E-Trade Looks To Net Despite Plan For 2d Office

Despite a plan to open what would be its second walk-in office in a couple of months, E-Trade Group insists it is not looking to establish a brick-and-mortar presence.

"We don't see a branch type of offering in our future," said Patrick DiChiro, an E-Trade spokesman. "We don't think it fits in with where the business is going today."

Rather, E-Trade is trying to pass on to the consumer the cost-efficiency and convenience of doing business on-line, Mr. DiChiro said.

"Today's customer is looking for 24-7 convenience," he said. And for those who want a high-touch approach, E-Trade has an extensive customer service team that answers phone queries, Mr. DiChiro said, and it is mulling a physical presence of sorts, perhaps through strategically placed kiosks.

The new office on Madison Avenue in midtown Manhattan is to open for business shortly, and customers will be able to open accounts on the premises, said a woman who answered the phone there this week.

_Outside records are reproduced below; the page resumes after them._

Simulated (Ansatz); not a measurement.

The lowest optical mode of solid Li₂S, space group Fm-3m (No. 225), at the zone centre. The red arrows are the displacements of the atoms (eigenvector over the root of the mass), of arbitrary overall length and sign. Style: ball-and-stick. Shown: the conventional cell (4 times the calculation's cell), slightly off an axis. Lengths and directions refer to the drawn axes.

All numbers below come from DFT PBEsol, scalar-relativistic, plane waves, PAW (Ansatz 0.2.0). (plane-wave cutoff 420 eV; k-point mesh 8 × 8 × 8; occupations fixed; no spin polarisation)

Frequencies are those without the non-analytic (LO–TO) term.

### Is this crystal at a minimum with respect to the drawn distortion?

For E-Trade, a Menlo Park, Calif.-based electronic brokerage that had $44 billion of customer assets at Dec. 31, the Manhattan presence is more about building a brand name than a fledgling branch network. Brand identity is clearly very important to E-Trade, where employees, including executives, greet callers on their voice mail with their names and a standard pitch for the company.

The company says it is not looking to mimic competitors such as Charles Schwab & Co. or TD Waterhouse Group, the brokerage business mostly owned by Toronto-Dominion Bank of Canada, which have pursued a successful hybrid approach to asset gathering, reaching customers through a combination of bricks and clicks.

In shying from building a branch network, E-Trade is taking a course sharply different from what established Schwab as a force in the industry and that continues to provide the bulk of its new business.

About 70% of Schwab's new accounts and 50% of its new assets come in through the San Francisco-based company's 341 branches, said Glen Mathison, a company spokesman. Still, an overwhelming 70% of trades are done on-line, he said.

Schwab, which held customer assets of $718.1 billion at the end of January, began its branch network in 1975 with just one office. By 1988 it had 100 offices; most of its expansion has happened in the last decade, Mr. Mathison said.

"People like to talk to someone in person when examining their portfolios," he said. The offices are a "beachhead for business development."

At New York-based TD Waterhouse, about 50% of new accounts come in through the company's 165 U.S. offices, said Frank J. Petrilli, president and chief operating officer.

And though about 80% of the trades transacted through TD Waterhouse in the United States are done on-line, the company will continue to open branch offices, Mr. Petrilli said.

"Our strategy is to be within 25 miles of 80% of the investing public in North America," he said. The company needs to open about 20 more branches to get there, he said, echoing Schwab's desire to get in front of the customer at crucial moments, such as when an investor reorganizes his or her portfolio.

"We believe our strategy of bricks and clicks is the winning one," Mr. Petrilli said.

The company's fiscal first-quarter results, reported Wednesday, seemed to underscore his claim.

TD Waterhouse reported net earnings of $57 million for the quarter ended Jan. 31, a hefty increase of 184% from the year before and a 172% increase from the preceding quarter. Revenues were up 77% year-over-year, at $382 million, and customer assets worldwide stand at $150 billion, the company reported.

E-Trade is going to have to overcome its aversion to creating a physical presence if it wants to compete with "the big boys," said Jaime Punishill, a senior analyst at Forrester Research Inc., a Cambridge, Mass., consulting firm.

"E-Trade has the aspiration to be a giant financial institution," Mr. Punishill said. But to get there, it must develop a bricks-and-clicks approach, he said. "People are multichannel users," he added.